SKANEATELES — Former TV weatherman Dave Eichorn talked climate change Tuesday at the Skaneateles Lake Watershed Agricultural Program's annual meeting.
His message to the crowd? Climate change is happening, and the Northeast does not have the infrastructure to handle upcoming changes.
"We need to start thinking in the back of our minds now about preparing for rapid, abrupt changes in weather, and what used to be normal just isn't anymore," Eichorn said.
Retired after nearly two decades on NewsChannel 9, the meteorologist is now a meteorology instructor at the SUNY College of Environmental Science and Forestry. He was the final presenter at the program's meeting at the First Presbyterian Church in Skaneateles Tuesday.
Addressing the farming community, he said the Northeast doesn't even seem prepared to handle the weather happening now. There were chuckles throughout the crowd. He referenced heavy rainstorms this past summer, and showed some slides of record-breaking snowfalls in New York state over the last decade.

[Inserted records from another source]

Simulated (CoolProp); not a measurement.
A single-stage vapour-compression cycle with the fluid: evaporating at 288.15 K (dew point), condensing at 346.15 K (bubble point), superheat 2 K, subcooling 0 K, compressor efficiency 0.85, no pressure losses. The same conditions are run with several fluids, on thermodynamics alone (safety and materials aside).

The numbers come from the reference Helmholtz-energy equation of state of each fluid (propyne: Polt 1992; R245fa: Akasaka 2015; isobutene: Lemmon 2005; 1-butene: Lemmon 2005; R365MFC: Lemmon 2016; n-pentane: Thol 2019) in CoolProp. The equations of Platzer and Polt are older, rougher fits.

"I think agriculturally," he said," I think we're going to be in a situation where we're going to have to recognize that what we're going through right now is not just a one- or two-year thing. We need to start making adjustments both in our structure, our hardware, our spreading of manure, everything that we're regulated to do, everything that we want to do."
The reason for the changing weather patterns, Eichorn explained, is due to a warming Arctic. The temperature rise there is changing the speed and direction of jet streams. Considering North America is sandwiched by two oceans, and storm tracks tend to move up the eastern seaboard, Eichorn said the Northeast and the Ohio Valley are getting some of the more extreme weather events.
But while they may appear extreme to residents, the events are what Eichorn calls, "somebody else's weather," getting pushed down into the Northeast region.
While Eichorn acknowledged that the climate has always changed, he said the difference today is the increased rate due to greenhouse gases. The only trend people may rely on now, he said, is the weather's variability.
"It's for real," he said about climate change. "It's really happening. It's quantifiably and measurably happening."
After the presentation, Executive Director of the Onondaga County Soil and Water Conservation District Mark Burger said he experienced a lot of bad things this year at work. In his annual review slideshow, Burger highlighted adversities farmers have faced after the heavy summer storms and harmful algal blooms.
"Farmers, I've got to ask you to stick together and support one another," he said. "One of the things I noticed is our industry may have been a little bit slow supporting each other. So when you have a neighbor that's going through a big project and it gets controversial, be there to support them."